Joining the Harvard Crimson and National Journal, the New York Times has enacted a new policy banning reporters from allowing sources to edit quotes after the fact in exchange for interview access. The process of quote approval, an increasingly common quid pro quo among Wall Street and political elites, was revealed by the Times itself back in July, and was roundly rebuked by journalism's keepers in the months since, including by the paper's new public editor Margaret Sullivan and media columnist David Carr just this week. "The practice risks giving readers a mistaken impression that we are ceding too much control over a story to our sources," said Times executive editor Jill Abramson in a memo today. "So starting now, we want to draw a clear line on this."
Now, as Sullivan reports, "Citing Times policy, reporters should say no if a source demands, as a condition of an interview, that quotes be submitted afterward to the source or a press aide to review, approve or edit," according to the memo, which can be read in full here.

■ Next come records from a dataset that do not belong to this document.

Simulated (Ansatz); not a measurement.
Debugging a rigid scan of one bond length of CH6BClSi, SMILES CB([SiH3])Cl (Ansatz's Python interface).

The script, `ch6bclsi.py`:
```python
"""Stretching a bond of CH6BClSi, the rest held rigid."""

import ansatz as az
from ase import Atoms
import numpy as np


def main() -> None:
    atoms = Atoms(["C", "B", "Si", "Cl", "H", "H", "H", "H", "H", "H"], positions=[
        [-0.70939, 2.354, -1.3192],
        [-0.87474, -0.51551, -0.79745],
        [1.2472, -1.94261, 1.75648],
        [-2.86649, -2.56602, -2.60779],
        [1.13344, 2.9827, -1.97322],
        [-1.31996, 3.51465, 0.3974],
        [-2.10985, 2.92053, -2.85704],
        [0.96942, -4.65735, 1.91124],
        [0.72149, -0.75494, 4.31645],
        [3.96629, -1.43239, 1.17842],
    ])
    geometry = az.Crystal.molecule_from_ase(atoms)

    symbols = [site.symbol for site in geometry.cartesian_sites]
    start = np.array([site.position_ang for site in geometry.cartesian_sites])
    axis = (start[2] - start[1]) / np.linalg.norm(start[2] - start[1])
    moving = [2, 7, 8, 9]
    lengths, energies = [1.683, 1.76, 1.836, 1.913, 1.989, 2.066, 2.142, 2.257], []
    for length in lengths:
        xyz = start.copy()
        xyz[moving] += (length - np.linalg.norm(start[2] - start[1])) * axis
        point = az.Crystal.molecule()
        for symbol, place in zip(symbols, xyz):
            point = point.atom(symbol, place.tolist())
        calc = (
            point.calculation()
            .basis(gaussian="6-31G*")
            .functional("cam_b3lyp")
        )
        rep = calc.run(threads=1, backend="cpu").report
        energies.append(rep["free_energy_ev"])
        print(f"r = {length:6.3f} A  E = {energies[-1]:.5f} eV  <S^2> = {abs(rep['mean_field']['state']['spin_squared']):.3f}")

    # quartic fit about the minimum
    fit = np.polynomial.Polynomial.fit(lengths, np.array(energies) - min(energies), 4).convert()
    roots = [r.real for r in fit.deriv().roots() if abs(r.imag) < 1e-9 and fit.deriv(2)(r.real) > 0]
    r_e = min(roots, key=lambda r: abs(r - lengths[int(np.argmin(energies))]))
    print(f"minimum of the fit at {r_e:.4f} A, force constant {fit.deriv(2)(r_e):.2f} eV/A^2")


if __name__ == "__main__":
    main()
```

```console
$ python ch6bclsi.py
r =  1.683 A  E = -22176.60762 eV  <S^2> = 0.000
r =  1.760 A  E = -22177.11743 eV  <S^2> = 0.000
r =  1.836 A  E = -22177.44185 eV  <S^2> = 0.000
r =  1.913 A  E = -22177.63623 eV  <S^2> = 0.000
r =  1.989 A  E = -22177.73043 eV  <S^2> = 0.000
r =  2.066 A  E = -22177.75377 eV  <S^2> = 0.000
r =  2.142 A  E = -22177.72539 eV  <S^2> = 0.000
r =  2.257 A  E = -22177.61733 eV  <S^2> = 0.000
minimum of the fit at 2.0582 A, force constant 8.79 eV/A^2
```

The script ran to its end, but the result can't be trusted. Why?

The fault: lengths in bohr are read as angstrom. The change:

Abramson said she's aware "we'll lose interviews" over this, because top figures may see not having final say over their quotes "as too risky," but noted that "anodyne or generic quotes that are scrubbed or changed don't add anything" to articles anyway.
"The practice is so ingrained," Abramson said, but when the Times makes a step, it's likely that others will, and can, follow. Buzzfeed editor Ben Smith, in reaction to the new rule, tweeted, "Times will make it a lot easier for the rest of us to push back too. Thanks !"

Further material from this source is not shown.